Configuring storage services generation three

Introduction

This page describes how Alexis Huxley installed and configures a replicated storage server.

The configuration described here is one developed during preparation for my Debian Wheezy rollout. The disk layout is as described there; i.e.:
login-vm-server-disk-structure

Note:

  • two systems are configured in this manner, with replication of the indicated volumes via DRBD
  • each system contains only one 4TB disk – there is no RAID – if a disk dies then reinstallation will be required, but data will not be lost
  • data is shared out of subdirectories on relatively large volumes whose names (i.e. mountpoints) are derived from the underlying format of the volume (i.e. the device being mounted)
  • server-side mountpoints more appropriate for advertising are presented to clients by using symlinks to the actual server-side mountpoints
  • bidirectional replication of media files is done with unison, called from a cronjob
  • replicated data is shared to other machines via NFS, unreplicated data is not shared
  • replicated data is shared with the machine itself and the ‘other’ machine, by using OCFS2 filesystem on top of replicated devices

Pdi (part of MDI) partitions the disk using a preseeded partman recipe; so no action is required. It also creates LVs for root and swap. So all remaining space is available for storage volumes.
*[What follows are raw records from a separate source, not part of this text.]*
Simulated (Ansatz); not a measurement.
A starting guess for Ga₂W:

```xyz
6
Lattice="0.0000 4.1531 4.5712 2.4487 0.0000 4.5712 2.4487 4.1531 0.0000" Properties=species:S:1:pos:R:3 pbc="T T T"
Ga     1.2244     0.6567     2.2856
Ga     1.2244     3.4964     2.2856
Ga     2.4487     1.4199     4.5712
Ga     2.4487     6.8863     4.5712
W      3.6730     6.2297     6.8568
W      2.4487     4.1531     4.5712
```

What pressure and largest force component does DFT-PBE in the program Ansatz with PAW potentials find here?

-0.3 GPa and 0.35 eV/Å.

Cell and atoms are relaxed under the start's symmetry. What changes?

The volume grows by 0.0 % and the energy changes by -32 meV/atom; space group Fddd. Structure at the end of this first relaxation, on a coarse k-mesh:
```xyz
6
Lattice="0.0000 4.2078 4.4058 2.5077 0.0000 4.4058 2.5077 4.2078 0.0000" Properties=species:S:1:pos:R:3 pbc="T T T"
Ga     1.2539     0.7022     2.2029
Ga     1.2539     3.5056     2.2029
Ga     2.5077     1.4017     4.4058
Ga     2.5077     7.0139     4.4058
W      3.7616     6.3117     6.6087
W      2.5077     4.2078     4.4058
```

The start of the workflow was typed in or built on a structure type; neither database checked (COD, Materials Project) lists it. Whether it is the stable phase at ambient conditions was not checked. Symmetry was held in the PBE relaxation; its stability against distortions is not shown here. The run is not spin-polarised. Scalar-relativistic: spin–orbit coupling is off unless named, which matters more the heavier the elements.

The commands and size below are derived from the diagram above.

Things to consider next time

This section is for the author to review before repeating this procedure.

  1. Create the libvirt-qemu user and group before installing any packages; this way I can force the same UID and GID across all OCFS2 cluster members, who will see the same files but otherwise disagree about who owns them, as illustrated here:
    rotini# ssh fiori ls -ld /vol/vmpool2/trennette.img
    -rw------- 1 vde2-net libvirt-qemu 16777216000 Jan  1 16:54 /vol/vmpool2/trennette.img
    rotini# ssh torchio ls -ld /vol/vmpool2/trennette.img
    -rw------- 1 libvirt-qemu libvirt-qemu 16777216000 Jan  1 16:54 /vol/vmpool2/trennette.img
    rotini#

Prologue

  1. Run:
    mkdir /vol
    apt-get install drbd8-utils nfs-kernel-server ocfs2-tools
    service drbd start
  2. If you are using secondary groups on NFS clients (i.e. users belong to more than just their login group), as in this example:
    chifferi$ id
    uid=1000(alexis) gid=1000(alexis) groups=1000(alexis),1001(multimedia-editors)
    chifferi$

    then you may encounter LP#409366 and you should run the following:

    perl -pi -e 's/^(RPCMOUNTDOPTS=).*/$1/' /etc/default/nfs-kernel-server
    service nfs-kernel-server restart

De-chicken-and-egging

The VM server currently depends on the DNS server VM; this dependency needs to be broken.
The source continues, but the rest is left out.